My attempt was to let x-1 = u

As x -> 1, x-1 -> 0, therefore as x-> 1, u -> 0.

So I obtained something which looked simple.

$$\displaystyle ab \lim_{u \rightarrow 0} \frac{a^u + b^u}{u}$$

Had it been a^u-b^u, Adding and subtracting 1 and splitting the expression into (a^u-1)/u and (b^u-1)/u would help solve the limit, which is loga+logb. Thus the answer becomes ab log(ab).

But since there is a plus sign, I'm confused on what I could do further. Incidentally, th answer to the question is ab log(b/a), which is quite close to the previous one, and does imply a sign change between the log expressions.

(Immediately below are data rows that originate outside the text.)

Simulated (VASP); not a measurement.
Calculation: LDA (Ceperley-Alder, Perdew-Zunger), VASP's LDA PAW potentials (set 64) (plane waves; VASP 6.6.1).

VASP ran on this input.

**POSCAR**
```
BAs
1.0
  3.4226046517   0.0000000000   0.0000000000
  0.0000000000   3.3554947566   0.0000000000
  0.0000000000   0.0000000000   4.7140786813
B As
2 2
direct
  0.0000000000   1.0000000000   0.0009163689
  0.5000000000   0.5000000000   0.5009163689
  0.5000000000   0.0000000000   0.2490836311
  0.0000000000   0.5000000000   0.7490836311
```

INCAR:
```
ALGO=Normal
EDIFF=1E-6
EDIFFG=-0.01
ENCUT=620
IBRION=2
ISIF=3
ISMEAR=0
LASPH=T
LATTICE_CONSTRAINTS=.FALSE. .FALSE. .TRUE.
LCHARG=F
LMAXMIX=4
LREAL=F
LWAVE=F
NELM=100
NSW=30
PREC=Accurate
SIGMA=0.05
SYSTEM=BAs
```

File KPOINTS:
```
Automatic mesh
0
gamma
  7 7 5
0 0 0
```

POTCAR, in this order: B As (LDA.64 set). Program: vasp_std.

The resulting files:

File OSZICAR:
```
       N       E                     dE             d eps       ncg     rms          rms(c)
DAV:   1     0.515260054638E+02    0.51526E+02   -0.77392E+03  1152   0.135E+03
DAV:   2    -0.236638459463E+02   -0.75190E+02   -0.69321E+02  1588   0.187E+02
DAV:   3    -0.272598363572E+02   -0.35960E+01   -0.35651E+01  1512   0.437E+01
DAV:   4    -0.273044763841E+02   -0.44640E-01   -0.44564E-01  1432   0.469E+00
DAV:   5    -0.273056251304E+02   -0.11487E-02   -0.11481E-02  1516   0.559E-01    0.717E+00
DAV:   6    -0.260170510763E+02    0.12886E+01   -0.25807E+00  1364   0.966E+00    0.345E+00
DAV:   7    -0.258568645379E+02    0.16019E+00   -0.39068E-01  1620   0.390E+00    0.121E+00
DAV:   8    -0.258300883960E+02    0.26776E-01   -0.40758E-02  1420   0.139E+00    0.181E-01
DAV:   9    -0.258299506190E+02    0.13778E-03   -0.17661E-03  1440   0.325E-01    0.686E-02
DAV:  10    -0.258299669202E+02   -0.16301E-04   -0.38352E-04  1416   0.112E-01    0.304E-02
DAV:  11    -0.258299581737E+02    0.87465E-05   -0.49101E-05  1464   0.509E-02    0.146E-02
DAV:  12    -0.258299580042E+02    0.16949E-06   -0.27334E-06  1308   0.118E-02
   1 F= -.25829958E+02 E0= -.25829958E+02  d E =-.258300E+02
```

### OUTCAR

Can anyone verify my substitution and just give a subtle hint towards the direction I have to look? Also, is there a place where I can find proofs of standard forms like lim(x -> 0) (a^x-1)/x = ln a etc.?

Thanks,
Sleek.

 

[AKG]

The numerator goes to 2ab. If either a or b is 0, the numerator is identically 0 (for positive x, in particular for x near 1) so the limit is 0. Otherwise, 2ab is finite non-zero whereas the denominator goes to positive infinity as x goes to 1 from the right and negative infinity from the other direction, meaning the limit doesn't exist. Perhaps you wrote the problem out wrong?